Thread: API stability [was: pgsql: Fix possible recovery trouble if TRUNCATE overlaps a checkpoint.]

On 24.03.22 20:32, Robert Haas wrote:
> Fix possible recovery trouble if TRUNCATE overlaps a checkpoint.

This patch changed the delayChkpt field of struct PGPROC from bool to 
int.  Back-porting this change could be considered an API breaking 
change for extensions using this field.

I'm not certain about padding behavior of compilers in general (or 
standards requirements around that), but at least on my machine, it 
seems sizeof(PGPROC) did not change, so padding led to subsequent fields 
still having the same offset.

Nonetheless, the meaning of the field itself changed.  And the 
additional assert now also triggers for the following pseudo-code of the 
extension I'm concerned about:

     /*
      * Prevent checkpoints being emitted in between additional
      * information in the logical message and the following
      * prepare record.
      */
     MyProc->delayChkpt = true;

     LogLogicalMessage(...);

     /* Note that this will also reset the delayChkpt flag. */
     PrepareTransaction(...);


Now, I'm well aware this is not an official API, it just happens to be 
accessible for extensions.  So I guess the underlying question is:  What 
can extension developers expect?  Which parts are okay to change even in 
stable branches and which can be relied upon to remain stable?
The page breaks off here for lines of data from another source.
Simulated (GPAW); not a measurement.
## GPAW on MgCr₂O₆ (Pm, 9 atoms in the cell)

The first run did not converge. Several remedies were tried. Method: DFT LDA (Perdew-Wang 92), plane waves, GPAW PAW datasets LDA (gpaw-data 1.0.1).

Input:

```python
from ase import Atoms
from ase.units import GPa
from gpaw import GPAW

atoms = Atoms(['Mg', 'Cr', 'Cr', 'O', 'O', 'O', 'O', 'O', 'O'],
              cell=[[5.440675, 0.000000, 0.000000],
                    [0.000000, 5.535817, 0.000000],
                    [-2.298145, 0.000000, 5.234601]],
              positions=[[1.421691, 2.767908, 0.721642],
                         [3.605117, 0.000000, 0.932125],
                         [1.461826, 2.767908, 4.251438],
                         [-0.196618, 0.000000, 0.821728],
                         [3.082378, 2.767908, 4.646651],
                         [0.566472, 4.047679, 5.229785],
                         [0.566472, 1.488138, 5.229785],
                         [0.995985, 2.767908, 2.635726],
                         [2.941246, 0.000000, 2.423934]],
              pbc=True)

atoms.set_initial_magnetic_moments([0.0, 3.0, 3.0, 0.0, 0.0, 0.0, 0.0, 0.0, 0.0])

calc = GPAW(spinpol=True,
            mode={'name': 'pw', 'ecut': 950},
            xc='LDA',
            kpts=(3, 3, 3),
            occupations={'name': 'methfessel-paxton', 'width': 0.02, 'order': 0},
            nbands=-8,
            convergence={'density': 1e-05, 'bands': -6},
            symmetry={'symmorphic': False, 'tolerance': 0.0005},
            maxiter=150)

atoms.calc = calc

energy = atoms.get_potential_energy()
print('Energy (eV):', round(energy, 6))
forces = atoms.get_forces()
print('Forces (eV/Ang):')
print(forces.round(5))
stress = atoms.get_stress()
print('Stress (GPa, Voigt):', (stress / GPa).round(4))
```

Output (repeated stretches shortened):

And for this specific case: Is it worth reverting this change and 
applying a fully backwards compatible fix, instead?

Regards

Markus Wanner



On Tue, Apr 5, 2022 at 9:02 AM Markus Wanner
<markus.wanner@enterprisedb.com> wrote:
> And for this specific case: Is it worth reverting this change and
> applying a fully backwards compatible fix, instead?

I think it's normally our policy to avoid changing definitions of
accessible structs in back branches, except that we allow ourselves
the indulgence of adding new members at the end or in padding space.
So what would probably be best is if, in the back-branches, we changed
"delayChkpt" back to a boolean, renamed it to delayChkptStart, and
added a separate Boolean called delayChkptEnd. Maybe that could be
added just after statusFlags, where I think it would fall into padding
space.

I think as the person who committed that patch I'm on the hook to fix
this if nobody else would like to do it, but let me ask whether
Kyotaro Horiguchi would like to propose a patch, since the original
patch did, and/or whether you would like to propose a patch, as the
person reporting the issue.

-- 
Robert Haas
EDB: http://www.enterprisedb.com



Robert Haas <robertmhaas@gmail.com> writes:
> On Tue, Apr 5, 2022 at 9:02 AM Markus Wanner
> <markus.wanner@enterprisedb.com> wrote:
>> And for this specific case: Is it worth reverting this change and
>> applying a fully backwards compatible fix, instead?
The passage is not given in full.